The freedom that comes from spiritual discipline

One of the great blessings of traveling is that it changes my regular patterns of work. While I have been busy on this trip to Malaysia - meetings, speaking engagements, luncheons and dinners - I have also not had the constant barrage of telephone calls, office appointments and the regular expectations of daily life. This has allowed me an opportunity for silence, prayer and reflection. I feel that I have sorely needed this inner space for some time now. I do live a busy life between my various roles.

In my devotional time I like to read the scriptures, pray, have a time of silent centering prayer, and also read something challenging, encouraging, or instructive, from a Christian author. Here's what I read yesterday. It was very helpful on the relationship between freedom and spiritual discipline:

When we begin to ask what the conditions of inner renewal are, we receive essentially the same answers from nearly all of those whom we have most reason to respect. One major answer is the emphasis upon discipline. In the conduct of one's own life it is soon obvious, as many have learned the hard way, that empty freedom is a snare and a delusion. In following what comes naturally or easily, life simply ends in confusion, and in consequent disaster. Without the discipline of time, we spoil the next day the night before, and without the disciple of prayer, we are likely o end by having practically no experience of the divine-human encounter. However compassionate we may be with others, we dare not be soft or indulgent with ourselves. Excellence comes at a price, and one of the major prices is that of inner control.

We have not advanced very far in our spiritual lives if we have not encountered the basic paradox of freedom, to the effect that we are most free when we are bound. But not just any way of being bound will suffice; what matters is the character of the binding. The one who would like to be an athlete, but who is unwilling to discipline his body by regular exercise and by abstinence, is not free to excel on the field or the track. His failure to train rigorously and to live abstemiously denies him the freedom to go over the bar at the desired height, or to run with the desired speed and endurance. With one concerted voice the giants of the devotional life apply the same principle to the whole of life with the dictum: Discipline is the price of freedom.

- From The New Man of Our Time by Elton Trueblood.

What spiritual disciplines do you practice? Has your experience been that as you become more disciplined your capacity for freedom grows alongside the disciplines?

Wednesday
Jul062011

Be a servant, and be free.

In recent months I have become quite fond of tumblr - of course it is the people that one follows that make tumblr so worthwhile. One of the people whose posts most resonate with my own theology and spirituality is invisibleforeigner. I find such depth, encouragement and challenges in the posts from this person.

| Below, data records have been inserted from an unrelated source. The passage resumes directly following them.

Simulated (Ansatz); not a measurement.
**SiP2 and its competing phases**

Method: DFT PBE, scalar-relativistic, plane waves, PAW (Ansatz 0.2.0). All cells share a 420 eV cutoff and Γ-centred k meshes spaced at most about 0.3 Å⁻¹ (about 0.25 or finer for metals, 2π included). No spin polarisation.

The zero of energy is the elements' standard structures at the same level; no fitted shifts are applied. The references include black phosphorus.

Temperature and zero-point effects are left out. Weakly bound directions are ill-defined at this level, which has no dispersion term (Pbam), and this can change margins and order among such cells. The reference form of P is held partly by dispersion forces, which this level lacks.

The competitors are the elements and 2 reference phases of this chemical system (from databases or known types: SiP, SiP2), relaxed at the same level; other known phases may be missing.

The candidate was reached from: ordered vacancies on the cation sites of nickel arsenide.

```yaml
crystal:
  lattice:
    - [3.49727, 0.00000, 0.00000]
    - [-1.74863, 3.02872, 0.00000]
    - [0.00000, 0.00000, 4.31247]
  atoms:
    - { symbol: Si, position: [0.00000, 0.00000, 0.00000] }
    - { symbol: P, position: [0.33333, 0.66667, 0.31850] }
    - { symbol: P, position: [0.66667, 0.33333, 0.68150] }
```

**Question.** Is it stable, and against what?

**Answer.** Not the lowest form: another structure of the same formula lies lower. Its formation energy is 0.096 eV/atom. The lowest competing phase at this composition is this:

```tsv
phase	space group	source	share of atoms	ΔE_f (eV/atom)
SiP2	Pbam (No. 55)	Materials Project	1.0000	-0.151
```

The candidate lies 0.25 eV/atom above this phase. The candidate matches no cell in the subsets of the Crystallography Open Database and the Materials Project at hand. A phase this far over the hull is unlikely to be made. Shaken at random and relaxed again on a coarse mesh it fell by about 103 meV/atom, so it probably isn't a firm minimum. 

Today invisibleforeigner posted the following deeply challenging quote:

Be both a servant, and free: a servant in that you are subject to God, but free in that you are not enslaved to anything – either to empty praise or to any of the passions. Release your soul from the bonds of sin; abide in liberty, for Christ has liberated you; acquire the freedom of the New World during this temporal life of yours. Do not be enslaved to love of money or to the praise resulting from pleasing people.

Do not lay down a law for yourself, otherwise you may become enslaved to these laws of yours. Be a free person, one who is in a position to do what he likes. Do not become like those who have their own law, and are unable to turn aside from it, either out of fear in their own minds, or because of the wish to please others; in this way they have enslaved themselves to the coercion of their law, with their necks yoked to their own law, seeing that they have decreed for themselves their own special law – just when Christ had released them from the yoke of the Law!

Do not make hard and fast decisions over anything in the future, for you are a created being and your will is subject to changes. Decide in whatever matters you have to reach a decision, but without fixing in your mind that you will not be moved to other things. For it is not by small changes in what you eat that your faithfulness is altered: your service to the Lord of all is performed in the mind, in your inner person; that is where the ministry to Christ takes place.

— St. John the Solitary, Letter to Hesychias

This is a very challenging way to live - to live as a servant and to live as a free person. Our world encourages us to live as free Lords, Lords of our own destiny and making, not as free servants.

Over the last four years I have struggled to choose the path of service - perhaps it is because I am so addicted to being a 'Lord'. I qualified early in a unique and interesting discipline. I was afforded great opportunity and favor within the Church. This was not good for me. My ego sought the recognition and affirmation that others gave. I soon realised that I was becoming less and less Christ-like as I lived the life of a Lord, instead of the life of service, living like Jesus. So, I took up a post that called for service. I decided to give my energy, training and ability to serve the ideas of others. I dedicated myself to helping other people to become the best that they could be. It has often been a challenging journey.

My wife and I were wise enough to make some small commitments that have helped us. We have turned away opportunities for greater earning capacity - simply stated we did not want to be owned by money. We want to be free to respond to God's call to ministry, wherever and whenever it may come.

It is not always easy. But, we are striving to be free servants - choosing to serve. Sometimes we get it right. Often we don't.